In a year-end report to her board, the symphony president ticked off the new hires.
"In the past 18 months, we have welcomed Karen Yagerhofer as our office manager; Eric Scheider as our orchestral manager for the HSO and HSYO, and our webmaster and IT person; formed a search committee and hired John Concklin as our music director for our three youth orchestras and our conductor for the Youth Symphony; hired Franklin Keel as the conductor for Prelude; and hired Turner Rouse as our new stage manager. Last but not least, formed another search committee and hired Meghan Penny as our development director."
To pay for program expansions like the youth ensembles, the HSO scaled back in other areas.
"We combined four jobs into one," Hastie said. "We had an exercise where we looked at what everyone did and looked at how we could do it smarter. It took seven different tries at the budget and concert (planning); that was very time-consuming and emotional because it was the first time we had ever questioned the repertoire. There wasn't any area that we didn't cut our budget in. Our first budget had a projected deficit. If you have a deficit budget it is almost impossible to get grants. We were able to cut our costs and not cut our quality."
The board recognized that the seating in the Blue Ridge Conference Hall at BRCC was not working. The chairs aren't numbered. So it changed to reserved seating and organized a hands-on ushering crew to help patrons to their seats.
"We sold over 100 more season tickets when we went to reserved seating," she said. "It was all over the board (in terms of requests); we found out very quickly a lot of people want the end. They wanted to come in and know they had a seat."
Season ticket sales rose to 375.
She's grateful that the community college helped by allowing use of the hall.
"BRCC has joined us as a partner in our third and sixth grade concerts; those cost us about $25,000 and we get no revenue," she said. "The college offered not to charge us recent for the facility, security, and custodial."

No 'magic bullets'
Even with all the budget trims, the HSO, like any community symphony, has to work hard getting grants and donations. The symphony received $4,000 from the city of Hendersonville and $10,000 from Henderson County.
"Even when we sell every seat, we can lose between $8,000 and $12,000," she said. Ticket sales cover about 30 percent of the cost. The HSO has a small amount in reserves but mostly it is counting on a balanced budget and running a tight ship to stay in the black.
"My board holds me accountable," she said. "I could not imagine not having the money to make payroll. And that's what a board is supposed to be; it's supposed to be about governance and supporting the symphony."

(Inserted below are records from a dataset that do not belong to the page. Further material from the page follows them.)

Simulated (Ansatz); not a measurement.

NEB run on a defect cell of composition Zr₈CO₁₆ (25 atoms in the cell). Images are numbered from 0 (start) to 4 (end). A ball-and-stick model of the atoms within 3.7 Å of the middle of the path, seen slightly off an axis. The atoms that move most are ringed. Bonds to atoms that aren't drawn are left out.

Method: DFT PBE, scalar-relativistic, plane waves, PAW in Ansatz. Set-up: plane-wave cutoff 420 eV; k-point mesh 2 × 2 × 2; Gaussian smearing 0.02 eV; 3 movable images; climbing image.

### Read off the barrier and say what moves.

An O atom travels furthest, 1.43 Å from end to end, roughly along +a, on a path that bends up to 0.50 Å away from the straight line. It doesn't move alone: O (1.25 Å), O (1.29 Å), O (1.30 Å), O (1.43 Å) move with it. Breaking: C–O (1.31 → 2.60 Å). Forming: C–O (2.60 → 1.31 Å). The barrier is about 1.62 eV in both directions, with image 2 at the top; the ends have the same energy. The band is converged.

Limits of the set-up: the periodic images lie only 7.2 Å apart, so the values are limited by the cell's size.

Wrapping up her year as president and looking ahead, Hastie gushes about the lineup for the season that begins in July. But when she talks about the nuts and bolts of running a non-profit, she turns into a tough-talking drill sergeant ordering the troops to dash into fire.
"It takes the same amount of energy to wish as to plan, and hope is not a plan," she says. "We're small and we don't have a lot of money. The only thing we have is time and we have to use that time very wisely.
"I can only stress, there was no magic bullets," she adds. "We had no large donations — none. We have done it through hard work and perseverance."